Editorial: Federal issues that hit home in Hamilton
When we talk about a federal election, there's a tendency to think about issues and politics writ large — national leadership, foreign policy, Canada on the world stage, managing federal finances, national unity or disunity.
But if you stop and think, you will see many national issues are also local, and some of those issues are particularly important in particular jurisdictions. So today, let's discuss election issues that are, or should be, of particular importance to Hamilton and surrounding area.
Earlier this week, the Federation of Canadian Municipalities did a useful thing by releasing its own platform — ostensibly a wish list of issues to improve quality of life in communities across the country. The platform asks federal parties to commit billions of dollars to local transit, cutting emissions and helping towns and cities prepare for and mitigate the challenges of climate change.
All sorts of infrastructure requires strengthening in the face of extreme climate — roads, bridges, sewer and water systems. This is especially important given that provincial governments, certainly Ontario's, are barely lifting fingers to help municipalities plan and cope. Fair enough, and ample reason for the federal government to open channels and work directly with local governments that are closest to the ground, feel the impact most and are in the best position to act quickly and practically.

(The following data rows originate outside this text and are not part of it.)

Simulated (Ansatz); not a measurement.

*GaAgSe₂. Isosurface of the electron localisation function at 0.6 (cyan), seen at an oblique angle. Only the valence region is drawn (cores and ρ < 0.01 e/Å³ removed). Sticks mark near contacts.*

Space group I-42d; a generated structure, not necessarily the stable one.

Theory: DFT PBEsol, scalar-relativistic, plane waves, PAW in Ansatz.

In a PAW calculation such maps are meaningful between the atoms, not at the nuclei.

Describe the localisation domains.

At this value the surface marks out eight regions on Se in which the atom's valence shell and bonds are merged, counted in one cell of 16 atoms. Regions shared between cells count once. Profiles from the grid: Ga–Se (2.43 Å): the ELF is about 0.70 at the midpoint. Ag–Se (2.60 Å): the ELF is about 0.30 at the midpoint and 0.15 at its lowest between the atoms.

To be fair, it's not as if the feds do nothing now. Through the Gas Tax Fund, Ottawa sent $2.2 billion to 3,600 municipalities last year. But as the FCM points out, things are getting more drastic quickly, and more is needed, so the platform's call to double the gas tax contribution is timely and appropriate.
Climate change isn't the only issue that manifests nationally and locally. Consider housing.
Across the country, housing issues mean different things. In the most expensive cities — Montreal, Toronto and Vancouver — the top priority might be affordability, which is why the Liberals, for example, want to offer more assistance to first-time home buyers in those cities.
Getting young families into houses is an issue here, too, but not as much as the affordable and social housing crisis. Hamilton has a waiting list of 6,700 individuals or families waiting for subsidized housing. The Trudeau Liberals' housing strategy committed $170 million over a decade, but the city hasn't seen that money yet. That money and more is needed to address the crisis, including repairs to 6,000 or so existing units.
On housing, too, cities cannot count on support from the province, which has basically turned its back on municipal issues other than cutting money. The Trudeau government's national housing strategy is one option, and other parties may have others. But we need to keep housing front and centre. It's an issue that resonates more in Hamilton than many other places.
The same is true of pension reform. We have the lived experience of Stelco, where thousands of pensioners faced the threat of losing benefits and income. The Liberals pledged to support pensioners, but haven't come close to reforming legislation to give pensioners more rights in situations like bankruptcy. That has caused the steelworkers union to set its sight on the Liberals, which is fair enough. But will other parties promise the reform pension protection? Can you picture Conservatives doing so?